Number of processes per GPU while running distributed data parallel

I have a question on basic concept. When we launch a distributed data parallel job over n GPUs, how many processes should each GPU have?

I ask this because I notice different patterns while typing nvidia-smi. Sometimes, each GPU has one single PID. And in total, there are n different PIDs. That’s what I would expect.

However, sometimes each GPU has n PIDs, with one PID using actual memory and all other (n-1) using 0 memory. Moreover, all GPUs shares the same PIDs. That’s hard for me to understand. Are the PIDs taking zero memory due to communication?

You’re right that DDP training should use one GPU per process.

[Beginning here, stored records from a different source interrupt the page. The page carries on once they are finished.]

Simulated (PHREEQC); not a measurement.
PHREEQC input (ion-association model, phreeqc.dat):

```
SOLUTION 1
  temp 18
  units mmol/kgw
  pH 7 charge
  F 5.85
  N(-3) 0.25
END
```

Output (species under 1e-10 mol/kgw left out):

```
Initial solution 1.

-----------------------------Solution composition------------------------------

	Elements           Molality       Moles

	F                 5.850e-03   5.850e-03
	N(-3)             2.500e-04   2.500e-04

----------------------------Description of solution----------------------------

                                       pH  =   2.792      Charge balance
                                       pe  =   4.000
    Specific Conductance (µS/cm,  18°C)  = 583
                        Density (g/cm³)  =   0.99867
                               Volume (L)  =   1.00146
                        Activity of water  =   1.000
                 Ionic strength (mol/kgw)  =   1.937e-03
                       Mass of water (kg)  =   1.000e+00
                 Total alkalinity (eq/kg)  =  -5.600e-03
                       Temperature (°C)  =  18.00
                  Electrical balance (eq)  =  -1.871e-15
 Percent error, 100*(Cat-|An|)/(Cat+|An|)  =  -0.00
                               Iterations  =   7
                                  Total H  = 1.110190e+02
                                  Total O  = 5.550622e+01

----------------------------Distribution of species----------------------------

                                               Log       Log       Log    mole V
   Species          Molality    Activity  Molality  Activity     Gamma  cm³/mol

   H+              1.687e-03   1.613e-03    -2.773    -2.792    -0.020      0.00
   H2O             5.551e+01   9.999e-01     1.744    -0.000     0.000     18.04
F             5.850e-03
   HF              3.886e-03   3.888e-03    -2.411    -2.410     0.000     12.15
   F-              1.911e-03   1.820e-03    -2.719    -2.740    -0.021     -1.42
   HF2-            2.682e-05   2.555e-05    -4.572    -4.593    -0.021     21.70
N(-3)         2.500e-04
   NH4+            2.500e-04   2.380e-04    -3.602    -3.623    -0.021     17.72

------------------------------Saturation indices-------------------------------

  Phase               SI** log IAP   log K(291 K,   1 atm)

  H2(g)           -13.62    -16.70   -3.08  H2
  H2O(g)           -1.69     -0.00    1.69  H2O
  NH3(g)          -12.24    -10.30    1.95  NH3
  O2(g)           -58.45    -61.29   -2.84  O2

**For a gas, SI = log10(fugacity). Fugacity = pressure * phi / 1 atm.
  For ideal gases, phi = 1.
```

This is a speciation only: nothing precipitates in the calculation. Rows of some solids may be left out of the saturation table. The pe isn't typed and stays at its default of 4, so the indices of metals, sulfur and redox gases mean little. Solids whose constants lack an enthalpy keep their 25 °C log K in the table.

Could you give an example nvidia-smi output that indicates the second case that you’ve mentioned? In general, this might happen if memory is allocated or operations are done on a GPU device that is not “assigned” to that process, although if DDP itself, and not the application, is doing this it is likely an issue we should fix. A script to reproduce would also be helpful.

This is a screenshot of nvidia-smi’s output, for the 2nd case. Let me explain a bit. There are 10 GPUs on this node. Someone else is using GPU 1 and 2. GPU 6-9 is not used. I’m using GPU 0, 3, 4, 5, running a DDP job with world_size=4, i.e., n=4.